A View of Customer-Centric HR

30 Aug

Most HR professionals focus their efforts on maintaining strong relationships with employees. While helping employees succeed is important to any company, HR professionals who operate solely for their workers are missing out on an opportunity to benefit an organization in other tangible ways.

One of the best ways to improve HR practices is by understanding that a company’s clients are also an HR department’s customers. By interacting with customers and improving customer relations, an HR department can create systems that help train, retain, and reward employees. Keep reading to find out how an HR department can evolve into a customer-focused department.

Change the Approach
In order to bring an entire company’s focus onto its customers, an HR department has to change its way of thinking. Rather than focusing entirely on the inner workings of an office, HR professionals should shift focus to include outside influences, particularly the customer experience.

According to Dave Ulrich, a management professor at the University of Michigan, a company can focus on not only being an organization that top candidates flock to, but also on acting as a company that employs people who draw in clients, the Society for Human Resource Management reported.

“Almost every HR practice can be filtered through the eyes of the customer,” Ulrich told SHRM.

He went on to say an integrated relationship among employees, customers, and an HR department is gaining in popularity, making it essential for companies to get on board with the trend before they get left behind.

Implement Training Programs
If a company wants to improve its client relationships, the first place to begin is with employee management strategies, particularly training employees. With sales- or customer-based companies, it’s important for managers and supervisors to train employees how to balance customer relationships with efficiency.

These training sessions should center on developing and maintaining positive client partnerships—HR staff can develop training packets and programs that show new hires the best ways to forge these relationships, as well as effective techniques to dealing with difficult clients and ways to keep companies coming back for more.

HR professionals can enlist the talents of top salespeople or employees who best exemplify customercentric traits a company is striving for. These training sessions remind employees of the importance of clients in their business and can improve sales and communication skills across an organization.

Establish a Positive Company Culture
HR professionals understand better than most how essential a positive company culture is to overall business success. When employees feel uncomfortable contacting their supervisors or have a negative opinion about their jobs, they are far less likely to succeed.

An office or employee with low morale may also be looking out for the next job opportunity. This is a huge detriment to a company—disengaged workers generally feel unattached to their jobs, and that translates onto customers as well. Although this is not an easy fix, HR staff would be wise to focus internal efforts on opening the lines of communication with workers, invite questions or concerns from employees, and encourage camaraderie between workers.

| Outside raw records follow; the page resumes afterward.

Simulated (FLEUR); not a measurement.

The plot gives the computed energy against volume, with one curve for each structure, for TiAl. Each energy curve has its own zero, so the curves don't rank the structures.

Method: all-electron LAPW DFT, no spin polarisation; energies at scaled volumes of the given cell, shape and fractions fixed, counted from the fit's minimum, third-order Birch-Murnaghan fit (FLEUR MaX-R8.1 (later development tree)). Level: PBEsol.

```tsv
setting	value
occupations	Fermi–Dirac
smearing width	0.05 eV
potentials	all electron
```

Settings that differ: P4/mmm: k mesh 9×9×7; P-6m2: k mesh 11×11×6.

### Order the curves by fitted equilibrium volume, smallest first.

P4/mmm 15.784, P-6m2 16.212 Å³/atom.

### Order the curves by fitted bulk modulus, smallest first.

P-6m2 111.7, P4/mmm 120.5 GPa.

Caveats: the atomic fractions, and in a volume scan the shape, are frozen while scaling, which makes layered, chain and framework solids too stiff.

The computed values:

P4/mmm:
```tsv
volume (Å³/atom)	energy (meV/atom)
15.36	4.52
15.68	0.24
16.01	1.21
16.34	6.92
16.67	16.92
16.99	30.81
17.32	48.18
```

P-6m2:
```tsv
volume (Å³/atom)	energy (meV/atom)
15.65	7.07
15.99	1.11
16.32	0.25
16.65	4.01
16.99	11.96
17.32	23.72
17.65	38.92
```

When workers feel optimistic about their jobs and engaged with the task at hand, they are more receptive to the idea of strengthening client relationships. By helping workers focus on client relationships, an HR department can greatly benefit a company. These improvements may feel like they are happening organically, as employees gain the drive to thrive in client communications on a regular basis.

Set up Rewards Programs
There are few greater ways to increase performance than through strong incentive programs. Companies can set up plans that financially reward strong sales numbers—a common practice—but can also set up systems that recognize the hard work it takes to improve client retention and satisfaction.

One way an HR department can increase client retention and happiness is by involving customers in the process. HR professionals can reach out to clients and ask them about their interactions with staff members who handled their business. If an employee receives a certain number of positive reviews, he or she can earn financial incentives such as bonuses, days off from work, gift cards, or tickets to a popular sporting event. The specifics are up to company officials, but the general rule applies that employees who have incentives to work toward excel in the workplace—including improved client relationships.

Learn More About Clients
Improving customer relationships can come from within a corporation, but HR departments that are looking to truly transform the way a company does business may want to enlist the help of current customers. According to the SHRM, HR professionals can go to sales meetings to gather information from clients.

HR teams should be clear that this is not an assessment of what clients want out of an experience and can stress to customers that a company wants to hear their input and include them in the process of improving product delivery and company practices.

Focusing on customers rather than employees can be a big adjustment for HR professionals, but implementing effective changes can help employees succeed and keep clients happy.